This scroll-body Premier guitar is one of the coolest and quirkiest 6-strings to come out of the New York area, and also one of the very earliest solid-body designs from the East Coast segment of the industry. After Leo Fender's introduction of the Telecaster and Stratocaster in the early 1950s, many of the other manufacturers jumped on the bandwagon, including Gibson, Harmony, Kay, Rickenbacker, Magnatone, and even the conservative Vega company.

For some reason the New York area builders (Gretsch, Guild, and the soon-to-expire Epiphone operation) avoided these new-fangled solid-body electrics altogether. Although Gretsch claimed their "Jet" line as solid, they were actually little hollow-bodies in disguise, as was Guild's elegant M-75 Aristocrat.
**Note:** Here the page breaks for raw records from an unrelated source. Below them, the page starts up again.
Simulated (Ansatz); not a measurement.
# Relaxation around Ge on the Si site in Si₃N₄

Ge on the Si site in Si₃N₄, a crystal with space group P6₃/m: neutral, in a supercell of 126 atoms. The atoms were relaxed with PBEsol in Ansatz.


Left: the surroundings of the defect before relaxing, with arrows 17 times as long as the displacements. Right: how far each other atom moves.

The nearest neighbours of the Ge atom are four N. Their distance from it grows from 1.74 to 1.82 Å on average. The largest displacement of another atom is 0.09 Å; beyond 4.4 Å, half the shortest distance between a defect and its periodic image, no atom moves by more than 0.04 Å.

In 1958, into this breach stepped the Peter Sorkin company, one of the city's larger Jobbers. Sorkin was by then a well-established distributor in New York City, and in the late '40s began to more aggressively promote their own often unique in-house brands, the flagship of which was Premier. Top of the line in Sorkin's catalogs, early Premier amplifiers were offered in a variety of sizes and often eye-catching styles, and soon became a well-known fixture -- on the East Coast, at least. Soon after a line of hollow-body guitars was added, which were also visually distinctive to put it mildly.

These were actually built by the United Guitar operation in Jersey City, but fitted out with eye-catching sparkle-themed pickguards and knobs. They were pitched as professional grade instruments, fitted with high quality hardware including pickups sourced from DeArmond and Fransch Electronics in Queens, NY. Sorkin also established a satellite company named Multivox as an electronics supplier, and the guitars have this name on the stamped plaque on the back of the headstock.

Mid-1950s Premier-labeled, United-built guitars were generally similar to Gretsch products, primarily full-body electric archtops and small "Bantam" models akin to the Guild M-75. By 1958, Sorkin dared go where those other local outfits did not -- into the solid-body realm. By this point the Les Paul and Harmony's Stratotones had been on the market for 5 years or so, making it hardly a new idea! Still, Sorkin did not copy any of these existing designs; in fact, the instruments they marketed are quirky and very original with a unique look and feel.

The 1958 Sorkin catalog featured these new Premier solid-body guitars listed in four finish options and available equipped with one, two, or three pickups. They were certainly visually striking; Premier's trademark glitter pickguard and sparkly knobs were retained, and most had gold-plated hardware. Despite these eye-catching touches, the body itself was the most visually interesting element. A Gibsonesque mandolin-style scroll was carved into the upper bass bout, while the cutaway below curved downward in a gentle arc. The top was bound into the scroll area, accented with a celluloid dot in the center. The back was dressed away somewhat like what Fender had done with the Stratocaster in 1954, making the guitar more comfortable to play.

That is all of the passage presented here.